Loch Ness may have its monster and Tibet its Yeti, but Australia also has its legendary beasts. This booklet collects a number of references, mainly from local newspapers, to a hairy man, known as a yahoo or dulagal, which has been reported in various places between Gippsland and Sydney. Most of the accounts are credited ultimately to Aboriginal lore, but there are one or two sightings claimed by white men.

How to Study
by Kate Barnett
Sun Books, 2 + 87pp., $2.50

This is a most useful book directed to the needs of students approaching the final year of secondary school or the early years of tertiary education. It is essentially practical advice to the student on how s/he can organise himself/herself to have the best chance of success. Advice is given on such matters as listening to lectures, reading, writing essays, taking notes and preparing for examinations. The differences between secondary and tertiary education are explained succinctly, and a useful chapter is addressed to parents. Another good chapter is on the importance of sleep. A weakness of the book is the emphasis it places on hard work – a sample schedule allots fifty-four hours a week to study, with no time for the vital activities of talking and thinking. Such a schedule not only misplaces its emphasis, but may give students an unreal idea of what is expected of them.

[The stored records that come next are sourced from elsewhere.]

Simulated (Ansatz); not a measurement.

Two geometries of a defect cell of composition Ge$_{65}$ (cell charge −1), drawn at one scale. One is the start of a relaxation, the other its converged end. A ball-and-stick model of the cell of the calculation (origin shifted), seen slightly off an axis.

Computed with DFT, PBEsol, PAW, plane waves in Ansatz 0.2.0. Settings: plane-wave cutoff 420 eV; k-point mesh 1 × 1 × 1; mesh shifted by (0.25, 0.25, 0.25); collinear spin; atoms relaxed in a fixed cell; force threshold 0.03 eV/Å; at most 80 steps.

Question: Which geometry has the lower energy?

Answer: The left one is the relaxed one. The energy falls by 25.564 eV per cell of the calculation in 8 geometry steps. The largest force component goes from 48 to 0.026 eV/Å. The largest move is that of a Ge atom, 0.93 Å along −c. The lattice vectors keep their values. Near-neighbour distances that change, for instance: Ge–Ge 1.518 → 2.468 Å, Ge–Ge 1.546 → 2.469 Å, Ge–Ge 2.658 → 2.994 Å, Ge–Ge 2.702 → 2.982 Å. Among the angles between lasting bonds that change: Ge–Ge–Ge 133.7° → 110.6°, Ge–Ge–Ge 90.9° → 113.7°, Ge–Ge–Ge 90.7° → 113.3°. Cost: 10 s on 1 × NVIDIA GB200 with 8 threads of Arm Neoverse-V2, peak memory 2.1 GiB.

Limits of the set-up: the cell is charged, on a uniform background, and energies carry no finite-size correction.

Educating for Literacy and Numeracy in Australian Schools
by JP Keeves, Jennifer K Matthews and SF Bourke
(Australian Education Review, Number 11).
ACER, 70pp., $4.00

This booklet provides a clear and accessible summary of the main results of the Australian Study of School Performance, which was commissioned by the House of Representatives Select Committee on Learning Difficulties. The full report of the study has been published by the Australian Government Publishing Service.

The study enables us to conclude that, while Australian schools are in general doing well by their students, there is a substantial minority who leave school without the skills of reading, writing and arithmetic which are necessary for them to play a full part in our society. The authors suggest a number of implications from this fact. First, teacher training courses need to ensure that all teachers are prepared to teach basic skills. Second, schools must be organised to cater for individual differences. Third, we need as a community to support a variety of schemes which are outside the formal education system but which can give adults the opportunity to develop skills that they did not learn at school. This booklet gives both a clear indication of the school's basic tasks and an informed starting point for any educational debate.

The Unknown Drug
by Thea Stanley Hughes
Movement Publications, London and Sydney, 32pp.
An old-fashioned temperance tract in modern guise for the young.
John Seymour’s Gardening Book
Australian and New Zealand edition, Oxford University Press, 62pp., illus., $5.95

This book is very English in its style of gardening, with an insistence on the importance of compost, digging and hoeing, but it has been adapted to Australian seasons. The gardening is directed to the production of vegetables, and the writing and illustrations are simple enough to inspire the beginner, or alternatively to charm the arm-chair gardener.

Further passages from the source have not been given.